On June 21st I wrote about the stalemate between the Republican and Democrats concerning the extension of Unemployment Benefits and adding potentially $33 billion to the National Debt; Militant Mondays – What Happened to PAYGO. My concerned back then was the spending ways of this government; and that eventually we as a nation have to pay attention to how we spend money. Even though adding $33 Billion is relatively a small amount compared to other government spending, I felt that Congress had to make sure they exhausted all viable possibilities in paying for this extension. I felt that the gov’t should follow the PAYGO rules that the Democrats championed.
Since then my stance has slightly changed as more information concerning how PAYGO works, past history and the alternatives being offered by Republicans.
- PAYGO – Is the practice of financing expenditures with funds that are currently available rather than borrowed. In the case of paying for the extension of Unemployment Benefits this is considered “Emergency Spending” and PAYGO rules do not apply.
- Past History – Since 1950 we have extended Unemployment Benefits in every Recession except one.
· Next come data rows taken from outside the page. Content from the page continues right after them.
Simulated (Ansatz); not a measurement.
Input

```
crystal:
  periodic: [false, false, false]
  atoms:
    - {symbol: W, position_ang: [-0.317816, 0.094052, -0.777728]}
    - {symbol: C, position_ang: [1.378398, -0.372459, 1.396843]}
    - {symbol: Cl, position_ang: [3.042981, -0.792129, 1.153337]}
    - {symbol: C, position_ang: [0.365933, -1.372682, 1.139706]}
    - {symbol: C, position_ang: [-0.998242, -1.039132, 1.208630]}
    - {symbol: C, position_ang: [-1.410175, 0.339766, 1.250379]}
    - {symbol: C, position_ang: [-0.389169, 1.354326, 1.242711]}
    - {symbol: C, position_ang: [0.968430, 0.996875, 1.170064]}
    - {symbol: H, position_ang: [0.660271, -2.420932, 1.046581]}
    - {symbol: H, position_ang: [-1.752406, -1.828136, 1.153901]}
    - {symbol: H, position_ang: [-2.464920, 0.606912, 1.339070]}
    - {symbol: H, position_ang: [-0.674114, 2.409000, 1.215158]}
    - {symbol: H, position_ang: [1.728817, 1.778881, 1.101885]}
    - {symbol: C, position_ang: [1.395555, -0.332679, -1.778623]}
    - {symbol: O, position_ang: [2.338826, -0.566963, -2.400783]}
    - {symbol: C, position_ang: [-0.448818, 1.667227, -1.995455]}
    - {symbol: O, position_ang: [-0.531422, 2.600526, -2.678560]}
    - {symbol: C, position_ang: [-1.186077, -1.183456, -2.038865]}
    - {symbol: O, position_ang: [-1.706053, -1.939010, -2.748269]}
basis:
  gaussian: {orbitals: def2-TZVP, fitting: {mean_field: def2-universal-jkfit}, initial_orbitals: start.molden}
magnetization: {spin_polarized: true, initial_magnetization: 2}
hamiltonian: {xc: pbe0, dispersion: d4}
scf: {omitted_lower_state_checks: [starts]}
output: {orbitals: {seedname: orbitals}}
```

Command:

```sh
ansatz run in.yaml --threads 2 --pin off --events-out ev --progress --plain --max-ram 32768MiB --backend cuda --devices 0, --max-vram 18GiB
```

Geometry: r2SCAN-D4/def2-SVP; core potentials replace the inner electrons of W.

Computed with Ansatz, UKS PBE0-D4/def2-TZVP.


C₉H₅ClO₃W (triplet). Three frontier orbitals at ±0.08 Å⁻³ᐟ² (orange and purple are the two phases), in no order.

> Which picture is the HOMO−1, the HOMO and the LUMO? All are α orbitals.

- Republican Alternatives – Use TARP (Troubled Asset Relief Program) money to help fund the $33 Billion needed for Unemployment Benefits. Under current law TARP funds can only be used to pay against the National Debt; there would have to be a change in the law. Also keep in mind when it was suggested earlier this year to use TARP money to fund a jobs bill; Republicans immediately shot that idea down without hesitation noting that TARP money should only be used to pay down the debt. http://www.politico.com/news/stories/1209/30216.html
Deficit hawks have also stated that not extending Unemployment Benefits could cause more harm to the economy as the money spent on Unemployment Benefits as that money would be used by the unemployed and put back into the economy immediately.
All of the above factors helped change my mind; initially I felt that sooner or later we will have to make tough decisions in order to put this country in the right direction. I don’t care if good ideas are from Republicans or Democrats; I just care about GOOD IDEAS! With that said I can tell you without a doubt that Representative Mike Pence (R-Ind) thoughts on how we should treat Unemployment Benefits is NOT a good idea. Recently Mike Pence was asked by Fox’s Wallace about the Republicans’ argument that the unemployment benefits be “paid for” — but why not also “pay for” a reauthorization of the tax cuts, which will cost $678 billion?
“The point is we’ve got to get this economy moving again and we can’t go back to the tax-and-spend policies of the Democrats or the tax-cut-and-spend policies of the prior administration.”
Many economist agree that Bush’s tax cut during his administration did not generate the economic growth they expected; so when you look at which could possibly have a worse impact on our National Debt. I’m pretty sure helping the rich and adding $678 Billion to the debt can cause a tad more harm than adding $33 Billion to the debt and helping relieve the struggles of 2.5 Million people without unemployment.
It boggles the mind how Republicans can say with a straight face that we should “pay for” extending unemployment benefits but hey it’s cool that wealthy Americans should get a tax break that doesn’t have to be paid.
Maybe it’s me, Michelle Bachmann can you help me to better understand this concept?
Correction Michelle Bachmann, Congress did cut budgets so that the majority of the extension of unemployment benefits will be paid for. Also as I stated earlier the exception to PAYGO is emergency spending. Extending unemployment benefits has always been considered emergency spending.
Bachmann stated she wanted President Obama to “Cut the dramatic government spending…”; Which seems to be more dramatic $33 Billion or $678 Billion?
With a 60-40 vote, the Republican filibuster was ended; setting up a potential final vote on the measure later Tuesday. The legislation would then have to return to the House for approval.
The roughly $33 billion cost of the plan will be paid for by new borrowing.
Democrats were able to reach the crucial 60-vote supermajority to overcome Republican filibuster only after Sen. Carte Goodwin (D., W.V.) was sworn in by Vice President Joe Biden a few minutes before the vote. Mr. Goodwin succeeds Sen. Robert Byrd (D., W.V.), who died in June.
Mark Knoller reports that House votes final passage to unemployment benefits 272 to 152. President Obama will sign as soon as bill reaches White House.
If there is something to be said, “Its On Broadway” to step up and say it!!!